Hi Jan,
On the contrary: one of the great things about MongoDB is that you can run it anywhere–on your laptop with MongoDB Community with the Atlas CLI’s local setup option, in the corporate data center with MongoDB Enterprise, and of course in the public cloud with MongoDB Atlas.
Using MongoDB locally, even offline or air-gapped, is a joy for developers everywhere!
You describe a web server hosted somewhere: ideally you’d host it in the same geographic region as your database.

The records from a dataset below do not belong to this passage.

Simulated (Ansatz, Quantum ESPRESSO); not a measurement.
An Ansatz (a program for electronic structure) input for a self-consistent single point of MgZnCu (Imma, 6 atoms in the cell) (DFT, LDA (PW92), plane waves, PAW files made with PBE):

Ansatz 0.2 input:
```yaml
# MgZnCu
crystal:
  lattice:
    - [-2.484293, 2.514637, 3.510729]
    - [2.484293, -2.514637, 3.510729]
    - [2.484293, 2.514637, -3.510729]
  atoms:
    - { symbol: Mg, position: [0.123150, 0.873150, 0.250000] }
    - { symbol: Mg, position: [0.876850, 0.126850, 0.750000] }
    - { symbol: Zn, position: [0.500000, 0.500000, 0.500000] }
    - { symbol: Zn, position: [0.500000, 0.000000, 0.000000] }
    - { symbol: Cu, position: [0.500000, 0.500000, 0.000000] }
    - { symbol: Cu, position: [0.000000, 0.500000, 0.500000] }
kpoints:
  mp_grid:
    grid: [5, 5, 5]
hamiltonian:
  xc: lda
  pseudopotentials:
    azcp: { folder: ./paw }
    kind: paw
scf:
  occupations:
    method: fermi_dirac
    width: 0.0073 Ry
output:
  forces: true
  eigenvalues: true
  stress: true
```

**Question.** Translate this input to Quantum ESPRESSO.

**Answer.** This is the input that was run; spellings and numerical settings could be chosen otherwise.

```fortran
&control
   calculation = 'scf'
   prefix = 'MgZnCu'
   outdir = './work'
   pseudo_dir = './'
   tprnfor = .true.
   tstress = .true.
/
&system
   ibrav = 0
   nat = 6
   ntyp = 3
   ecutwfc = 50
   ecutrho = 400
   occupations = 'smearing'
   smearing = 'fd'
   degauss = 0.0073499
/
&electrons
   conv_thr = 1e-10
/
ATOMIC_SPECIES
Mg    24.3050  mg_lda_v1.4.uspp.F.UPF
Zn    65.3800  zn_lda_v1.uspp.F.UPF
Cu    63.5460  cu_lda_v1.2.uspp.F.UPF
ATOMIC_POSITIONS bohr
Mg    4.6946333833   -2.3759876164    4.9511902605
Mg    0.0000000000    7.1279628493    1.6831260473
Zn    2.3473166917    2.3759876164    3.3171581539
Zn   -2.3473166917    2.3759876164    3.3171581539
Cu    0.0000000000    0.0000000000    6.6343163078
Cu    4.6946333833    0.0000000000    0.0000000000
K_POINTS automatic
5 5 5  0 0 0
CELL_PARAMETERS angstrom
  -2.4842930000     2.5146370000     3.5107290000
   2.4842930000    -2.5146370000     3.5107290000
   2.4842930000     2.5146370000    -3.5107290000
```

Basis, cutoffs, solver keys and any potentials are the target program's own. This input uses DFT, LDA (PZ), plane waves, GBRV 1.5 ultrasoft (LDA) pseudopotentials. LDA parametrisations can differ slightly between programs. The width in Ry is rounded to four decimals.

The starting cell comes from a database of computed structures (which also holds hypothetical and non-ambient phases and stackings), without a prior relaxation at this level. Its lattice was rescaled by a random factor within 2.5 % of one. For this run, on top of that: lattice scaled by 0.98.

Regarding performance: as a general rule, it’s important to understand that in the public cloud you’re talking about routnely making network calls that cross racks and availability zones in a physically specific region: the close proximity means network hops take <2ms… This is not significant for general purpose database performance use cases and has the major added advantage of a multi-availability zone posture for high availability including, for MongoDB replica sets in MongoDB Atlas, automatic failover. (Note there are some non-general purpose exceptions that are extremely latency intolerant–think high frequency trading and ad serving where you may optimize latency at the cost of high availability).
You should not see a material difference between running a web server locally connected to a local MongoDB instance and running the web server in the cloud connected to a nearby MongoDB Atlas cluster. However, depending on how you’re using the database, there can be some “gotchas” that manifest as a difference. For example if you’re not using authentication and TLS network encryption locally, you may notice that the time required to initiate a connection is lower than the TLS and auth handshake necessary to connect to a cluster in MongoDB Atlas… Sometimes folks find themselves pathologically opening and closing connections in their code, instead of re-using a connection pool. This is the kind of thing to “look out” for that could manifest as a meaningfully different performance experience in the cloud compared to local!
Hope that helps: and happy local development + remote cloud journeys ahead!